Quadlings, tinkers, and a china doll join the familiar cast of Munchkins, flying monkeys, and witches to conjure a tale of a conniving carnie named Oscar Diggs’ rise to power in Oz the Great and Powerful. This prequel, of sorts, to the 1939 film titled The Wizard of Oz is based on works by L. Frank Baum who wrote the original book titled The Wonderful Wizard of Oz, which was published in 1900.
Oscar “Oz” Diggs (played by James Franco) begins his journey in Kansas as an unsuccessful carnival magician who pulls upon more strings attached to women’s hearts than upon rabbit ears from out of hats. Oz yearns for greatness instead of the mediocrity he sees within his own existence. He despises his assistants and highlights their faults by angrily shouting insults at them. The sullen tears of a disabled girl (Joey King) who believes his powers will make it possible for her to walk again have no effect on him. Even the news from Annie (Michelle Williams), his beloved girlfriend from years passed, that she has received a marriage proposal from another suitor, does not persuade him to choose the promise of fulfillment that stands in front of him, that of a family life, over his dubious prospect for prominence. Enter the gale!

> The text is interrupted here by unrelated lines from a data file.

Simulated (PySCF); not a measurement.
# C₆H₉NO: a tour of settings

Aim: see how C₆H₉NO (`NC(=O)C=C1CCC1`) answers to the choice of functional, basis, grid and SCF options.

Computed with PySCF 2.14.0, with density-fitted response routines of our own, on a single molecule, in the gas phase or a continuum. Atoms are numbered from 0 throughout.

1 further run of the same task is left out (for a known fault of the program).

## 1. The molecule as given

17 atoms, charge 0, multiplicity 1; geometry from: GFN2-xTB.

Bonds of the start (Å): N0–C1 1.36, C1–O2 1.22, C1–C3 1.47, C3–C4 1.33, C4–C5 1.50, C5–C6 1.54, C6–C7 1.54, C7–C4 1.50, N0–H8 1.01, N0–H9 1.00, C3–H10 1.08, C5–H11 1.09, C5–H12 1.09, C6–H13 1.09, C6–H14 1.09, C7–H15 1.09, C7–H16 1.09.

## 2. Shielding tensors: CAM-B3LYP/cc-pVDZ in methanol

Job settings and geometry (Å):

I will stop short of sounding a spoiler alert for all you stragglers out there who have not yet seen the movie. Giving away the details of a story’s denouement is wholly unforgivable. I’m still pissed off at the guy in front of me in line for Attack of the Clones who, talking to his buddy, loudly informed him and anyone else within an earshot that “Anakin gets his arm cut off in this one.” Thanks Jerk! But what I will say is that the extra few dollars to see the majestic Land of Oz in 3D is well worth it. The classic corridor themed opening credits are equally phenomenal, as is the water-spewing river fairy which made me blink, the storm of raining spears which made me flinch, and the billowy entrance of the Wicked Witch of the West which made my inner child cower.
The Wizard of Oz has always been a character that I’ve struggled to view as favorable. He is after all, a “humbug,” as the Scarecrow played by Ray Bolger in The Wizard of Oz put it. The genius of Oz the Great and Powerful lies in its ability to convince us to trade the trickery for the ingenuity, and to overlook the dastardly for the stealthy. With wicked witches in pursuit and the precious china in pieces, haggling over the would-be wizard’s virtuousness may not be the wisest course to take, depending on the seriousness of the character flaw in question and provided that he can indeed rid the land of the greater evil. And of course, for all of his slyness, we do need the Wizard to rid the land of the greater evil.
But for all the genius Oz the Great and Powerful exudes, one thing it cannot do is replicate Judy Garland (Dorothy), Ray Bolger (the Scarecrow), Jack Haley (The Tin Man), Bert Lahr (the Cowardly Lion) and Terry (Toto) on the yellow brick road. Though I’m told a sequel is in the works that may reprise The Wizard of Oz characters we all have grown to love over the years, nothing will ever compare to their songs. The innocence of Judy Garland’s voice in Over the Rainbow, Ray Bolger’s whimsical If I Only Had a Brain, the tenderness of Jack Haley’s If I Only Had a Heart, and the hysteria of Bert Lahr’s If I Only Had the Nerve and If I Were King of the Forest are what I would have asked the Wizard for if I was a Hollywood director in Emerald City.